Joslin says his group is not for climbers with what he calls a “super-aggressive high skill level.”

“It’s for people who want to break into the sport and not feel intimidated,” Joslin said. “We make it kind of a family-friendly affair.”

Joslin’s Meetup has 26 members, with a core of around 10 people who are active in the group. Members learn or brush up on skill-building techniques, such as knot-tying or using different kinds of climbing equipment.

“In the middle of ice season we surge to 15 to 20 people who are active,” Joslin said. “In the middle of summer we’re kind of in a lull, everyone’s out doing their own things, trying to limit out on salmon, maximizing family time. As winter creeps up, we’ll notice an increase in attendance at socials, get together to ski, snowshoe.”

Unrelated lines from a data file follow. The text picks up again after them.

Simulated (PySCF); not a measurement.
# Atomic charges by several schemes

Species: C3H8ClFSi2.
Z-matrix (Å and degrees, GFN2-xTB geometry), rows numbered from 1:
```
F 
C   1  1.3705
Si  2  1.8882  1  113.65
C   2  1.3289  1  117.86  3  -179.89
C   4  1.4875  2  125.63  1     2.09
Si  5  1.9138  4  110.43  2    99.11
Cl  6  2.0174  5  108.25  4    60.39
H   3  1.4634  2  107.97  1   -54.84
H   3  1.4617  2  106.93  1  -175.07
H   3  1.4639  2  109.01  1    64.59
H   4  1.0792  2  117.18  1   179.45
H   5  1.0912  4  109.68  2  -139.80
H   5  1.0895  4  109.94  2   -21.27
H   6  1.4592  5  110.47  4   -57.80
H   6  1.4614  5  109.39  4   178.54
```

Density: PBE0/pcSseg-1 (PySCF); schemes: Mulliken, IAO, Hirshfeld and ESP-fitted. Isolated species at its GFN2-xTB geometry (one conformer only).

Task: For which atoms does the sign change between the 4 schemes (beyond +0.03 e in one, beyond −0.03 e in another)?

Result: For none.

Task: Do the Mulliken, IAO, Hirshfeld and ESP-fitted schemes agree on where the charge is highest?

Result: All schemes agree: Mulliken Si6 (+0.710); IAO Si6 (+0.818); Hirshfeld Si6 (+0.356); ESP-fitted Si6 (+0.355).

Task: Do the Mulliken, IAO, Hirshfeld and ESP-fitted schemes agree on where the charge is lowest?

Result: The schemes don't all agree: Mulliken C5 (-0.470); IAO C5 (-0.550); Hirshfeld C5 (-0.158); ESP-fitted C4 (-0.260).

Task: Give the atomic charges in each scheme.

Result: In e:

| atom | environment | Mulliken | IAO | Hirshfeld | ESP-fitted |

Joslin says his wife, Cristy Joslin, his best friend, Adam Miracle, and Adam’s wife, Cherie Miracle, help anchor the Fairbanks Mountaineers Meetup.

“Although I originally founded the group, it would not be what it is today without their dedication and assistance,” he said. “Besides, you usually don’t find me in the mountains without Adam and our wives close by.”

Joslin says the group’s approach to welcoming newcomers is casual and safety-oriented. It offers monthly socials where people can meet and gauge each other’s abilities. The group also coordinates climbing get-togethers at places like Dragonfly Creek, Fox Creek, Grapefruit Rocks, Granite Tors and Johnny Cash Falls.

“When I first started climbing in San Antonio 10 years ago, no one offered advice or told me my technique was wrong. I kind of had to figure stuff out on my own,” he said. “I couldn’t care less if I climb Denali, I just want to share the experience of getting out in the mountains and playing. If someone wants to go on a trip but doesn’t have gear, my garage looks like a virtual REI.”

Delving Into New Cultures

Donald Hennessey organizes a Spanish language Meetup in Anchorage because he wants “to practice, learn, grow and just speak the language on a regular basis.”

“I took a Spanish class, liked it and continued—that was in 1985,” he said. “What I want to be able to do is speak rapidly with a group of people, like they’d speak in a Spanish culture. I invite native speakers to the group; it’s nice to be able to talk with native speakers.”

The Spanish language has intricacies, because it is spoken in 23 countries, Hennessey said.

“There are different usages of the words in all those countries,” he said. “It’s the same with English. I don’t know specifically how to use words in Australia and England though I understand most of the words they say. In Spain, you say you miss someone differently than you say you miss someone in Colombia.”

The Meetup exposes its members to these linguistic complexities as well as opening doors into Spanish culture in other ways.

“Sometimes we fix some kind of Spanish meal and we sample some of these foods, which are diverse,” Hennessey said.

People in the Meetup have goals as diverse as the fare they try.

“One woman is doing missionary work in Mexico and would like to have casual conversation with the housewives she works with,” he said. “We also had a guy who went to Spain to study in the university, wanted to learn a more complex use of the language.”

Seeing Things in New Ways

Marco Gutierrez organized an Eagle River Camera Club Meetup four years ago for members of a camera club searching for a venue to serve as an information hub.

Twenty-five people participate on a fairly regular basis, he said.

“Some nights we do some sort of actual photography, go on a photo walk,” Gutierrez said. “We did a session on learning to use different types of light. We’ve done macrophotography in the studio and about gear, techniques, how to get particular shots, how to shoot something like the northern lights. We mix it up.”

Members sometimes loan photography equipment to others in the group, giving them a way to see how a piece of gear performs before making the commitment to buy it.

People attending a Meetup can broach and discuss with the group ideas they find in online or magazine articles or forums—sometimes they chat about a topic and other times they might make that topic the focus of the meeting. Guest speakers like Jeff Schultz, the official Iditarod Trail Sled Dog Race photographer, or Anne Nevaldine, a master gardener from Anchorage, come in and talk about techniques they use in the field.

“We learned when out photographing flowers in the wild, to use flower clamps and carry pieces of construction paper in the camera bag so you can isolate the flower in the wild to shoot it,” Gutierrez said.

One of the best things about having a Meetup centered on photography is that it gives shutterbugs a place to talk shop.

“If you talk about photography for 15 minutes to your friends or spouse, their eyes begin to glass up,” he joked.